Hi Andreas
Lets think about some better fine tuning. "NOT LIKE '%salsa%'" might
catch also Vcs URLs that are intentionally somewhere else. While I'd
love to see all packages on Salsa, it might be sensible to start with
packages that are unintentionally not in Salsa so
udd=> SELECT COUNT(DISTINCT source) FROM sources WHERE release = 'sid' AND
(vcs_url IS NULL OR vcs_url like '%alioth%' OR vcs_url like '%git.debian.org%' OR
vcs_url like '%svn.debian.org%') ;
count
-------
2213
That might make a real challenge to bring that number below 2000 until
end of my term. Any help to approach this is welcome.
Well, let's look at some of these other d.o URLs.

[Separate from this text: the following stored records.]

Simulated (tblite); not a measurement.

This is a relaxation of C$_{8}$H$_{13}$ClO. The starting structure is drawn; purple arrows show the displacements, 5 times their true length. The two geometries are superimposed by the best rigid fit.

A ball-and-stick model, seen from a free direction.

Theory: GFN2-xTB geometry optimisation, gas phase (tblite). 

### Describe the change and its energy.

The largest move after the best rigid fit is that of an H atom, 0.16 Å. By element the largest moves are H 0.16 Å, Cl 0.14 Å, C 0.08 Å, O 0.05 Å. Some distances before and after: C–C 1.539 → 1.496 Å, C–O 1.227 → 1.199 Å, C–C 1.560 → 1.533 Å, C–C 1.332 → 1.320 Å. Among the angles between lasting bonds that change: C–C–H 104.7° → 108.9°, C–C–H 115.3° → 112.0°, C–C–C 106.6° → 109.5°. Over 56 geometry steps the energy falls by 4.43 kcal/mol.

- Not our alioth: There are 16 vcs URLs in there that have 'alioth'
in them but aren't alioth.debian.org; they are git hosted but not
on Debian infrastructure (and perhaps not in a place that facilitates
collaboration in the way being discussed)
- dgit.debian.org: There are 30 in there that are dgit.debian.org.
That surprised me, maybe I don't know enough about dgit.
- git.debian.org: There are 146 with git.debian.org - none of these VCS
URLs work any more
- svn.debian.org: !4 list svn.d.o but like git.d.o that's dead. svn.d.o
doesn't even exist as a hostname any more.
There's 161 packages in sid with old d.o URLs pointing to alioth.
There's a reasonable chance that a good portion of them are also not
maintained.
- 11% of them list their maintainer as Debian QA Group
- 13% of them have a current O bug (another 1 with an RFA)
- who knows how many are otherwise abandoned with MIA maintainers or
maintainers who have just moved on to other things
There was a recent discussion about what to do with VCSes for orphaned
packages. Maybe if it doesn't exist on salsa, it's worth creating one in
the salsa.d.o/debian/ namespace as part of doing the QA upload?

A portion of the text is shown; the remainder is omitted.